Money and politics: A Q&A with NY1 statehouse reporter Zack Fink
NY1 statehouse reporter Zack Fink was on the front lines of the budget tug-of-war in the capitol this year, which lead to some uncomfortable questions – like when he asked Gov. Andrew Cuomo about his new top staffer Melissa DeRosa's perceived conflicts of interest. Luckily for us, "friend of the Slant podcast" Fink was totally comfortable fielding our questions, explaining why he thinks DeRosa's appointment is an important issue, the “anger” in Albany and the political gamesmanship of Cuomo’s “free college” plan.
C&S: You questioned Gov. Andrew Cuomo about his newly appointed secretary, Melissa DeRosa, whose father is a powerful Albany lobbyist. What did you make of his answer, suggesting the premise was sexist?
ZF: No one would suggest that Melissa didn’t earn this position, that it’s not deserved – that’s not what’s going on here. The original question that I wanted to get to the governor in that exchange was, what are you doing to assure the 19 million people in this state who already believe that there’s a bit of a revolving door between people who have money and who have access to government and those who work in government, they’re not getting an unfair advantage in getting their issues heard, as opposed to people who don’t have that kind of money? That’s the question. And the question to be answered.
The governor said the implication was that it was sexist to even ask that question if you’re not asking the same question to everybody. That’s a little bit like saying, if you get caught speeding, ‘well everyone was speeding, so it doesn’t mean that’ – you’re still speeding! It’s still a valid question in this particular case as to what you’re going to do. It’s the highest-ranking position within the administration. Secretary is a very big deal. And again, this is very much deserved. DeRosa is a real streetfighter. She’s about as good as it gets in terms of an operative. She really is. That being said, there are some potential appearances of conflicts and the question remains, what are they going to do to make sure people don’t have an uneasy feeling about that?
C&S: The Excelsior Scholarship program, or Cuomo’s “free college plan,” is now getting some negative press. Why is that?
ZF: The Excelsior Scholarship program wound up being a bit different than what was first proposed with Bernie Sanders back in January. Free tuition is not all it’s cracked up to be when you start to really get into the details of what this is all about – for example, most students are part-time. A lot of them work. Room and board, meals, textbooks – these things all cost money. So it’s not always the tuition that’s the biggest nut to crack when you’re preparing to go to school. I think there’s no question that it’s a step in the right direction. It’s certainly hard to turn around and say this is a bad thing, or this isn’t going to help students. Of course it will! Will it help the number that had originally been promised, or people had been led to believe? It remains to be seen.

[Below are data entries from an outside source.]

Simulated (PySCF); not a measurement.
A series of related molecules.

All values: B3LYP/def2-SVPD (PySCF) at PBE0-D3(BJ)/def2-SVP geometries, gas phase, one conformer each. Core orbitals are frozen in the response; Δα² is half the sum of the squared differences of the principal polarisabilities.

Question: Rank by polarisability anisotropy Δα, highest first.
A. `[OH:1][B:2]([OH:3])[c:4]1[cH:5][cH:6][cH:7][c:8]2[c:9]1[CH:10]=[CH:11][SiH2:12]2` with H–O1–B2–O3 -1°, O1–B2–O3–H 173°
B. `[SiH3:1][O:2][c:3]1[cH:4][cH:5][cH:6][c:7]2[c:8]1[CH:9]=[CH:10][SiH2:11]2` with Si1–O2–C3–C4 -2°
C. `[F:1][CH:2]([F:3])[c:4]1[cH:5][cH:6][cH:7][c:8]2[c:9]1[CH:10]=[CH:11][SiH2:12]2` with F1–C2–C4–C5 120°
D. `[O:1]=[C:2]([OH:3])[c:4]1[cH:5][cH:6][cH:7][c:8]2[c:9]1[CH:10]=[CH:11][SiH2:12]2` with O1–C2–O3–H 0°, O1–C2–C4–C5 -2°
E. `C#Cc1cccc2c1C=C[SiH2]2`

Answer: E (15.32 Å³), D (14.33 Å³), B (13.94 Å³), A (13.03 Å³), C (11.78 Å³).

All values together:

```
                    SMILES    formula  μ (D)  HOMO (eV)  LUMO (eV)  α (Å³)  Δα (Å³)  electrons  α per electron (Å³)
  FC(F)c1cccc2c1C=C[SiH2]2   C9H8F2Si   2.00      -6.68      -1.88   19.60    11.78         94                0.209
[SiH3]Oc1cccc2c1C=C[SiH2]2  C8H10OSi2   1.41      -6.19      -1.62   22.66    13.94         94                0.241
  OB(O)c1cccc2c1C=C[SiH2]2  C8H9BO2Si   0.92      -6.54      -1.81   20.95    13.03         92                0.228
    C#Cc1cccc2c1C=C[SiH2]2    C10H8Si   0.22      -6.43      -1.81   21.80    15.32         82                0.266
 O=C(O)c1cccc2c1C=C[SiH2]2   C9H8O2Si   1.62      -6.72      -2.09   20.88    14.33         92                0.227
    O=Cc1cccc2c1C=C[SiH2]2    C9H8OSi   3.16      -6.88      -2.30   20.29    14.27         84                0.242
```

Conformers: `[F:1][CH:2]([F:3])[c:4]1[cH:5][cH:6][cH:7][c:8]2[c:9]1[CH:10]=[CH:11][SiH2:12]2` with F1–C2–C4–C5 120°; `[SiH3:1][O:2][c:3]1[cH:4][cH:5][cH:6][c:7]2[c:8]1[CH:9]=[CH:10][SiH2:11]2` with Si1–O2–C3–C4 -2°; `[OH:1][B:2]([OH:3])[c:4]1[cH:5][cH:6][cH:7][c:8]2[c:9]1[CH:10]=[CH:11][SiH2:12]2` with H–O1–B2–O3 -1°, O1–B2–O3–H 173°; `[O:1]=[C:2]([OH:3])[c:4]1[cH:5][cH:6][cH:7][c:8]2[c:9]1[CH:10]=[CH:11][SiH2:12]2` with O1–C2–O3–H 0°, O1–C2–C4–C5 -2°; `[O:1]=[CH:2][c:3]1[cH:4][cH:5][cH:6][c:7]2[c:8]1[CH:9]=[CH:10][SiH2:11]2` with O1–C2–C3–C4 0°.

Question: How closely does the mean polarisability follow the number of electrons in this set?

What was curious to me about all of this also was how willing the Republicans were to go along with it. It really hit their voters – I mean people whose households are making up to $125,000 a year, that’s the suburban voter. That’s the moderate Republican voter that everybody is fighting over in terms of these individual Senate races.
C&S: Is this the most acrimonious you’ve seen the state Capitol since you’ve been reporting up there?
ZF: I think this was the worst I’ve ever seen, certainly since Gov. Cuomo gained power. It’s always contentious, it always comes together and falls apart a few times before it comes back together again, but this was by far the worst. Once they blew that deadline, there was just anger. Anger from the second floor, from Cuomo’s office. Members of the Legislature were furious – they felt as though they were being gamed on a number of issues, including Raise the Age. They felt like the governor wasn’t on their side about it, they felt like Jeff Klein of the IDC wasn’t on their side about it, they felt outnumbered. And there’s some lingering trust issues between the Assembly and Cuomo over the pay raise going back to last year.